Question about pin_memory and Dataloaders

I’m trying to use pin_memory and then later non_blocking to speed up transfers to the GPU and I am running into a problem where it seems like the data is not being transferred to the GPU.
The error is:
RuntimeError: Input type (torch.FloatTensor) and weight type (torch.cuda.FloatTensor) should be the same or input should be a MKLDNN tensor and weight is a dense tensor

Any help as to why/where the problem is would be helpful. Several code snippets below provide details on my setup

My dataset is a custom dataset (custom PulsarData class) and I added a pin_memory method as follows:

def pin_memory(self):
    self.ft_data = self.ft_data.pin_memory()
    self.dt_data = self.dt_data.pin_memory()
    self.labels = self.labels.pin_memory()

    return self

In addition this class has the following getitem method

def __getitem__(self, index: int)-> tuple:
    ft_data = np.empty((*self.ft_dim, self.n_channels))
    dt_data = np.empty((*self.dt_dim, self.n_channels))

    # Do some processing before passing observation to model 
    ft_data = s.detrend(np.nan_to_num(np.array(self.ft_data[index], dtype=np.float32).T))
    ft_data /= np.std(ft_data)
    ft_data -= np.median(ft_data)
    
    dt_data = np.nan_to_num(np.array(self.dt_data[index], dtype=np.float32))
    dt_data /= np.std(dt_data)
    dt_data -= np.median(dt_data)

    ft_data = np.reshape(ft_data, (self.n_channels, *self.ft_dim))
    dt_data = np.reshape(dt_data, (self.n_channels, *self.dt_dim))

    # Return data as PyTorch Tensor
    return torch.from_numpy(ft_data), torch.from_numpy(dt_data), torch.tensor(self.labels[index])

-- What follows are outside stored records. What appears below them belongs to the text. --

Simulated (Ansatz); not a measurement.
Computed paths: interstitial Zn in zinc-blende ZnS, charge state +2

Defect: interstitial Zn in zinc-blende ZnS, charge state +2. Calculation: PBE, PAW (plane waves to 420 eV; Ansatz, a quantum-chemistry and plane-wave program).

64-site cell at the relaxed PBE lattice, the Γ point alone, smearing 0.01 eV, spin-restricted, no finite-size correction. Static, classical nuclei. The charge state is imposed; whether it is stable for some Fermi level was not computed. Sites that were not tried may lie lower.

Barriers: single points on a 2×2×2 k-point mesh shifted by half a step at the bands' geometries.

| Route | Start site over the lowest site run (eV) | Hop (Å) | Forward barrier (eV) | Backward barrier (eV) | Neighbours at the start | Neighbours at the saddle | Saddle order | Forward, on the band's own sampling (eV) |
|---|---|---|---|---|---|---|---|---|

The dataloader in my training code is as follows:

train_data = PulsarData(files=train_data_files)
train_data, validate_data = random_split(train_data, [0.85, 0.15])

tr_dataloader = DataLoader(train_data, batch_size=args.batch_size, pin_memory=True, shuffle=True)
v_dataloader = DataLoader(validate_data, batch_size=args.batch_size, pin_memory=True, shuffle=False)

I pass the dataloader to another function that performs a single training pass (NOTE: DEVICE is essentially a constant for cuda. I use the same value to load the model to the GPU):

def train_loop(dataloader: DataLoader, 
           model: nn.Module,
           data: str,
           loss_fn: _Loss, 
           optimizer: Optimizer,
           batch_size: int,
) -> None:

size = len(dataloader.dataset)

# Set the model to training mode - important for batch normalization and dropout layers
model.train()

start_time = time.time()

for batch_idx, (freq_data, dm_data, labels) in enumerate(dataloader):
    batch_data = None

    # Load labels to device
    labels = labels.to(DEVICE, non_blocking=True)

    # Add some noise to freq data to help avoid overtraining
    if data == "freq":
        noise = torch.randn_like(freq_data) * .1
        batch_data = freq_data + noise
    elif data == "dm":
        batch_data = dm_data
    else:
        print(f"Invalid data type provided: {data}", flush=True)
        sys.exit(0)

    batch_data.to(DEVICE, non_blocking=True)
    predicted = model(batch_data)

batch_data is not moved to DEVICE since you need to assign the output to a variable:

batch_data = batch_data.to(...)